High VRAM usage with ZeRO 3.

huggingface / alignment-handbook

Robust recipes to align language models with human and AI preferences

https://huggingface.co/HuggingFaceH4

Apache License 2.0

4.28k stars 367 forks source link

High VRAM usage with ZeRO 3. #58

Closed nathan-az closed 7 months ago

nathan-az commented 8 months ago

Bug report that I'm hoping to fix with https://github.com/huggingface/alignment-handbook/pull/51

Right now VRAM usage is high, even when using CPU offloading for parameters with ZeRO stage 3. My guess is that this is because if a GPU is detected, the model is being moved to it, regardless of deepspeed settings.

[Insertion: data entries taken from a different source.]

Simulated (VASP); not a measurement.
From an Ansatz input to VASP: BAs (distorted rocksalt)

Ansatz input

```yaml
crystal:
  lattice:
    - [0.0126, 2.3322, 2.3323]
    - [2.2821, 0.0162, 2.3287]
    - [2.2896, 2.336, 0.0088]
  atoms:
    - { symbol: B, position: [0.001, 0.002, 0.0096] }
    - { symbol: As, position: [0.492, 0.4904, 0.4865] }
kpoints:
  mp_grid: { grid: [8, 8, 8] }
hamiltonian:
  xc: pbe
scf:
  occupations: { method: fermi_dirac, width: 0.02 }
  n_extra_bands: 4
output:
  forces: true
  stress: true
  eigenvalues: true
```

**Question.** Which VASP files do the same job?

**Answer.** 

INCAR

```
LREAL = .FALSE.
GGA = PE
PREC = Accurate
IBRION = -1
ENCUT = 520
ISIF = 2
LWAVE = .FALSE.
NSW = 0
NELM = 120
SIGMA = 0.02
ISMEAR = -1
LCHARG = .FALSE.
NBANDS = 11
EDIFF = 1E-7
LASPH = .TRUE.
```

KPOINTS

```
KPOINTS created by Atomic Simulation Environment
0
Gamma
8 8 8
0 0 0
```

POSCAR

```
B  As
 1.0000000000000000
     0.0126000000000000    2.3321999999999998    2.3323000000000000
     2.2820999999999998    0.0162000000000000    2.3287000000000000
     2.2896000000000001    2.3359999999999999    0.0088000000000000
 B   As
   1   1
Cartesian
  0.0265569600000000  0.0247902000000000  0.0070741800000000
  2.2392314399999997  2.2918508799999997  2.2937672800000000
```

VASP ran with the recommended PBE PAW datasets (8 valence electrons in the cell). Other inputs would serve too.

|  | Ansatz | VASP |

orendar commented 8 months ago

Agreed, I noticed the same thing - specifically, even without any offloading, zero3 should shard the model across GPUs. So for example for llama 2 70b, using hf trainer deepspeed integration I get ~20GB VRAM used on each GPU on 8xA100 node after loading the model, whereas in this codebase I get OOM. Similarly for loading in 8bit I expect 10GB VRAM on each GPU but get 70GB VRAM on each GPU etc.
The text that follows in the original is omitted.